1996 - present
The Museum reimagined its fossil halls in the 1990s. Chronologically arranged exhibits were updated to reflect evolutionary relationships. The Halls of Saurischian and Ornithischian Dinosaurs, the Lila Acheson Wallace Wing of Mammals and Their Extinct Relatives, which includes the Hall of Primitive Mammals and the Paul and Irma Milstein Hall of Advanced Mammals, the Hall of Vertebrates Origins, and the Miriam and Ira D. Wallach Orientation Center were the result of this rearrangement in exhibition (4, 1994/96, p. 5).

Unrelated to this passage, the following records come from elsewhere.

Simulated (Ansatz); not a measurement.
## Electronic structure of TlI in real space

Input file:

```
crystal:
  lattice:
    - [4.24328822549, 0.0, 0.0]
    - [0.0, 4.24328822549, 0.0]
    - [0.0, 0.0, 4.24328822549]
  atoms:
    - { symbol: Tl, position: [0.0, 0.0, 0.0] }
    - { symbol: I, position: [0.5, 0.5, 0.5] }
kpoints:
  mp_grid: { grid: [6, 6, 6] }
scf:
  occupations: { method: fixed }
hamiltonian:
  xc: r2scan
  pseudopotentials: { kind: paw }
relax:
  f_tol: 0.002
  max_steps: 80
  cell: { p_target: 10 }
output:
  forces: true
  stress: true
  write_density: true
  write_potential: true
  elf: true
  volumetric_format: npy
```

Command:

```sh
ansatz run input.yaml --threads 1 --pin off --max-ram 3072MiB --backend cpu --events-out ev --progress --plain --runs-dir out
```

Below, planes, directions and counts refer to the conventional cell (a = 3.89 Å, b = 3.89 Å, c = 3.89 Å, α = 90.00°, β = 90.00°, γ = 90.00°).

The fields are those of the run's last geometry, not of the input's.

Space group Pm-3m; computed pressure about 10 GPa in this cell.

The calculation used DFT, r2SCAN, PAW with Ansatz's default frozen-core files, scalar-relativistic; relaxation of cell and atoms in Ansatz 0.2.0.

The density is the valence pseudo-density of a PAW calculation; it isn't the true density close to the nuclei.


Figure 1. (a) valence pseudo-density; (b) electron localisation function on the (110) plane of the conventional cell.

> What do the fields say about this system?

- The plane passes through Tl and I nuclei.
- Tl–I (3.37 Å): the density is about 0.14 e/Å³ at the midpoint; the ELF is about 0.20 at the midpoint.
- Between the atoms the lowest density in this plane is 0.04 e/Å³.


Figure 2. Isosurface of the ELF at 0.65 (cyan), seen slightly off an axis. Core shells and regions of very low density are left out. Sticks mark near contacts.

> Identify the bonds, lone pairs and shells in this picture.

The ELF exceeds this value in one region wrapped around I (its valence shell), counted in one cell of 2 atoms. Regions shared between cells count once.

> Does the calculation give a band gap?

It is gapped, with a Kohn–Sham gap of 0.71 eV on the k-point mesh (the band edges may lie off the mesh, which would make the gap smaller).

The Hall of Vertebrate Origins displays approximately 250 fossil specimens of the earliest vertebrates, animals that lacked a fully developed backbone but had a distinct head with a braincase; fishes, the most diverse group of vertebrates today; amphibians and their extinct early relatives, the first vertebrates to walk on land; crocodiles, turtles, lizards, snakes, and their relatives, the first animals to live entirely on land; giant marine reptiles such as plesiosaurs, mosasaurs, and ichthyosaurs; and flying reptiles known as pterosaurs, the first flying vertebrates (1).
This hall also features several exhibits that allow visitors to touch the fossilized remains of long-extinct animals. These “touch fossils” include a 100-million-year-old fish; the tooth of one of the largest sharks ever to have lived; and a vertebra from a plesiosaur, a marine animal. Other highlights include Stenopterygius quadriscissus, the jaws of Carcharodon megladon, and models of Coelocanth, Dunkleosteus (1).